Monday, 3 March 2014

On self-publishing in rapid fires

Full title: Write & Sell Your Damn Book
Author: Paul Jarvis
Publisher: Paul Jarvis (2014)
Genre: Non fiction, motivational
Attributes: 55 pages (930Kb), e-book

On the scale of zero to oneZERO PLUS (i.e. bought from Amazon.com, $0.89)


To get going, one needs to get rid of certain fears and anxieties traditionally associated with publishing. This is, it appears to me, the central message of this text, half-motivational speech, half do-it-yourself philosophy.
Forget about book length, writing tools, endorsements, contracts. Forget about audience, promotion, platforms, printing, pricing, finding the right cover or the right font type. Forget about all this at least initially. At least while you proceed with the creation of the book you are going to sell. Jarvis’s advice is to make a list of all the obstacles you might foresee (and there will be many, as we know), and then simply do away with every point on that list. Because what matters is to have something to worry about rather than worrying about something you don’t have.

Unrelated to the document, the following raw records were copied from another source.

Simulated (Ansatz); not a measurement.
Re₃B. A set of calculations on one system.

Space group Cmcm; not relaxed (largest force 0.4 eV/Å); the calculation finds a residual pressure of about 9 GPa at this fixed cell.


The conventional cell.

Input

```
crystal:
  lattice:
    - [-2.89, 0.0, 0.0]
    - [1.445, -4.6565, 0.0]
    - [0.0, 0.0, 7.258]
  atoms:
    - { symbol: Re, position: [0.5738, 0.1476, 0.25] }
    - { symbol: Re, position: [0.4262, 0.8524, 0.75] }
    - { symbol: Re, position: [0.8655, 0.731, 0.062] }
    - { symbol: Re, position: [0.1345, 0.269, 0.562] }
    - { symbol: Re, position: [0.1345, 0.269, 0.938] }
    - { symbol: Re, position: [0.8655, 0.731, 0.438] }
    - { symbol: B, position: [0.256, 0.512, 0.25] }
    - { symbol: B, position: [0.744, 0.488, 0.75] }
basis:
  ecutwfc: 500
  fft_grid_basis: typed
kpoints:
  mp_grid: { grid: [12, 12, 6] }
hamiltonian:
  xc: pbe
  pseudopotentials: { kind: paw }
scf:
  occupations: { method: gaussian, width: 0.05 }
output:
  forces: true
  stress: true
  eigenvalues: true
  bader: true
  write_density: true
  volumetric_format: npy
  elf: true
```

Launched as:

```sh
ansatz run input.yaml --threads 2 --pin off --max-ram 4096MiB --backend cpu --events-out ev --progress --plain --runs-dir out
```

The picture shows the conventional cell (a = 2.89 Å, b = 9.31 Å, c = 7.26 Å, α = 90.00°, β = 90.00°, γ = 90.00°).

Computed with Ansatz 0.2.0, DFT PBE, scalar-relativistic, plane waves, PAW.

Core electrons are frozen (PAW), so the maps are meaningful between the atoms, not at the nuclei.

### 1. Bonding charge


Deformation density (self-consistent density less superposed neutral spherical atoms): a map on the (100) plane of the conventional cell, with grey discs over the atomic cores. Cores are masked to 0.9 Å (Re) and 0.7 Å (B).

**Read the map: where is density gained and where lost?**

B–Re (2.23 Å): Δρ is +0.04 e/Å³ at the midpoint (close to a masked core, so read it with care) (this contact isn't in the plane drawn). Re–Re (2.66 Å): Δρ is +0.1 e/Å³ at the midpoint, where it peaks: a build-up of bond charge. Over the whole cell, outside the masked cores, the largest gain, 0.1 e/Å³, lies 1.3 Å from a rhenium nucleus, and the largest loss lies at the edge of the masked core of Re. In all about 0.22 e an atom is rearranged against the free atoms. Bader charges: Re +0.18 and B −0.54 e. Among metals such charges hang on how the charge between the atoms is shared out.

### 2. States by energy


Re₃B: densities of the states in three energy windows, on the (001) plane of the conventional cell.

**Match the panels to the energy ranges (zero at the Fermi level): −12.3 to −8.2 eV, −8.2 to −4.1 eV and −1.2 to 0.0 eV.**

Traditional publishing may very well be the cause of a lot of procrastination
when it comes to writing the damn book. Penguin steps and all.
Source: The Telegraph

What Jarvis brings to the fore is a type of energy that can only reside in words. Reading the book you get to realize that every single problem has a language that can speak it. And that, to anyone who thinks about starting a venture (writerly or otherwise), is the nudge in the ribcage that gets the mechanism rolling. Everything that keeps the writer from writing is a damned handicap; and that includes overactive brains that think only in terms of worries and fears. To put it in Paul Jarvis’s words,
“If you start thinking about making your writing great or selling lots of copies, tell your brain to screw off. Any time spent not thinking about what you’re currently writing is time you’ve just wasted.”
Yes, swear if you want, along with the author. By spitting these words out you make room for others to come and inhabit your vocabulary. In doing so, you also find the way words leave – so that you can use that avenue later, when they become too much to bear and you need, indeed, to spit them out.
It comes in circles, doesn’t it?
To sum up, Jarvis’s text is short, punctilious, aphoristic, with a lot of bullet points to shoot the page for easy memorization. This is a booklet you finish in under an hour (thinking included), but which leaves you energized and, possibly, pumped up for the next writing spree. If you want to learn economy of words, this is one of the places you might want to try. The book has been designed as a series of short lessons, each lesson under five pages in length, organized for maximum gain and minimum waste of time.
“Save the flowery language for your next poetry slam, you hippie,”
the authors yells. And that means making efficiency your religion, since
“most people have almost no attention span”
and spending too much time trying to persuade them means wasting hours of your creative life.

And now I’m feeling very worried about all the extra words I’ve put in this review.

4 comments:

  1. Indeed. Writing does not mean worrying, and nor should we be writing to stop worrying. There is a bit of a hasidic reminder there - whatever you do, give it all your focus, heart and mind. We fail, of course, for we "have almost no attention span" and are at most times occupied by worries and fears, either abstract or concrete.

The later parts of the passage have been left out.